HIVE participants work a booth at the University of Nebraska-Lincoln’s Big Red Welcome event in August.

With its first semester under its belt, HIVE is planning to do more than just sleep in over the upcoming winter break.

The student-driven organization at the the University of Nebraska-Lincoln, which we spotlighted in August, is gearing up for a busy spring semester.

Beginning in mid-January, HIVE will host about two dozen workshops on tech and startup-related skills such as iOS development, Final Cut Pro, Adobe Illustrator and team building (a full schedule will be posted this month).

As the culmination of its first year, HIVE plans to co-sponsor a Startup Weekend University of Nebraska-Lincoln April 5-7, and an app contest April 10, in which the best team will win a private dinner with local entrepreneurs.

What is HIVE?

At a high level, HIVE is “a platform for innovation, set up to help any student, at any skill level, transform their ideas into reality,” HIVE’s Brad Severa said during a presentation last week at Turbine Flats. Severa, a UNL Information Services staffer, recently began a full-time assignment to HIVE.

The group promises to help participants:

  • Learn how to create their ideas
  • Collaborate with people who have the skills they need to complete their ideas
  • Share their interest with people of similar interests
  • Connect them with professionals who need their ideas

In essence, HIVE aspires to be “a place swarming with activity” in both the physical and digital space, said Sourabh Chakraborty, a senior electrical engineering student and one of HIVE’s leaders.

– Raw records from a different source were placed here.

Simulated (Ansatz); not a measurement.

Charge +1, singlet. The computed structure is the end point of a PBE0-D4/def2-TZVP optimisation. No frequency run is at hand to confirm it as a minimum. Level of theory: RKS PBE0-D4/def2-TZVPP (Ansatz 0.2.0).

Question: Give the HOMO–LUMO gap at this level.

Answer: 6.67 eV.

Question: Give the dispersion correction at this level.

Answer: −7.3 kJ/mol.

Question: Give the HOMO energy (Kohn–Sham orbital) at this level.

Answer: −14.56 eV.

The group also aims to bring together the various UNL departments and the Lincoln and tech communities, Severa said.

“We want to be the schmooze in Nebraska for anybody who wants to build stuff,” Chakraborty said. To that end, all of the workshops are open to the public.

How can the public participate in HIVE?

Specifically, the pair asked the assembled entrepreneurs and creative types at Turbine Flats to do four things:

  • Tell HIVE about you, your company, your startup story and what you do, etc.
  • Tell HIVE what you need. “You should be able to post a job requirement in the morning,” Chakraborty said, “and by the end of the day, HIVE should be able to connect you with a bunch of resumes for your jobs.”
  • Contribute by volunteering to teach a workshop or serve as a mentor, contest judge, advisory committee member or app contest prize dinner participant.
  • Donate. HIVE has raised $10,000 toward its $20,000 goal to pay for prizes, speakers and food for events. 

The time commitment is flexible, Chakraborty said, and Severa stressed that any involvement from the community is invaluable for the credibility and believability it lends HIVE’s message to students. “Students think they know what they need, but they don’t,” Severa said.